Human rights lawyer, Nicholas Opiyo will spend his Christmas in Kitalya prison where he has been remanded on money laundering charges. He appeared this morning before the Nakawa chief magistrate Dr. Douglas Singiza who read for him the charges of money laundering.
The magistrate didn't allow Opiyo to plead to the charges, saying his court lacks jurisdiction over the matter. He, therefore, remanded Opiyo to Kitalya prison until December 28, 2020. Judiciary spokesperson, Solomon Muyita, says Opiyo's file has been forwarded to the registrar for onward transmission to the Anti-Corruption court which has jurisdiction over the matter.
Prosecution alleges that on October 8, 2020, at Absa bank Garden City branch in Kampala district, Opiyo's organization Chapter Four Uganda where he is the executive director received $340,000 (over Shs 1.2 billion) through account number 6004078045 well knowing that the money in question was proceeds of crime.
Opiyo, who is a renowned critic of government over human rights violations, was picked up by plain-clothed operatives on Tuesday from Lamaro restaurant in Kamokya, a Kampala suburb where he was having lunch with his colleagues. He was taken to the Police Special Investigations Department headquarters in Kireka together with four other lawyers/human rights defenders.
They include Simon Peter Esomu, Anthony Odur, Herbert Dakasi and Hamidu Tenywa who have since been released without any charges being preferred against them. Several national and international organizations including the Uganda Law Society have condemned Opiyo's arrest and subsequent detention beyond the mandatory 48 hours without appearing in court.
It is also alleged at the time their arrest Opiyo and his colleagues were strategizing to investigate the circumstances under, which more than 54 people lost their lives during the November protests triggered by the arrest of the National Unity Platform presidential candidate, Robert Kyagulanyi.
"We find it deeply troubling that Nicholas is being charged with offences under the Anti-Money Laundering Act because of his work as the executive director of Chapter Four. The bank account listed in the charge sheet is the organizational bank account belonging to Chapter Four Uganda, and not to Nicholas Opiyo. The funds mentioned in the charge sheet is a grant from one of Chapter Four's reputable recurring and long-standing donor who legally support Chapter Four's work of promoting and protecting human rights" says a statement from Chapter Four.
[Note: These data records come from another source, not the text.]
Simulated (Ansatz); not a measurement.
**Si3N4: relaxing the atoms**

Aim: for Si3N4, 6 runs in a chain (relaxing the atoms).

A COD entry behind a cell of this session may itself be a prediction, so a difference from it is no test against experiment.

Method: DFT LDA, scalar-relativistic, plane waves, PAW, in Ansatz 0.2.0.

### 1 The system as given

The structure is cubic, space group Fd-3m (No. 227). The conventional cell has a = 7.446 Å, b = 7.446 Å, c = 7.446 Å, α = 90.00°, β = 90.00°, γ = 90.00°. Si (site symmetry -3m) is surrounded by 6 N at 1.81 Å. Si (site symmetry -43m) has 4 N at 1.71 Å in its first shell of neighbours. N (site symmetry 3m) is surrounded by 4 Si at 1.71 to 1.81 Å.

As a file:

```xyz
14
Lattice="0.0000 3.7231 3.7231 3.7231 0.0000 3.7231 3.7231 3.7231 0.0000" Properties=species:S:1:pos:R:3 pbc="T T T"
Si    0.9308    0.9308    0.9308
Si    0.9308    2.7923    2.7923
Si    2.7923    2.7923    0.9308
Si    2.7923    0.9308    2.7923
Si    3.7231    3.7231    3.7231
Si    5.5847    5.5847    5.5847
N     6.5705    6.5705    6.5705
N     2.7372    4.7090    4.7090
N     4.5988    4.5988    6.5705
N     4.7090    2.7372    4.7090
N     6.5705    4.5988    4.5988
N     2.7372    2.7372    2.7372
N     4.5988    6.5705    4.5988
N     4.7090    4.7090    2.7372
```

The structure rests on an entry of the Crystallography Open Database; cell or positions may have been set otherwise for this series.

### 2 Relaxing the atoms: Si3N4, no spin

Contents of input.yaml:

"Chapter Four is a human rights organization, duly registered as a Non-Governmental Organization (NGO) with the NGO Bureau and as a company limited by guarantee with the Uganda Registration Services Bureau (URSB). Further still, Chapter Four Uganda fully complies with its legal obligations under all the relevant laws, including Anti-Money Laundering Act. It files annual returns to the relevant statutory bodies, revealing its source of funds and activities."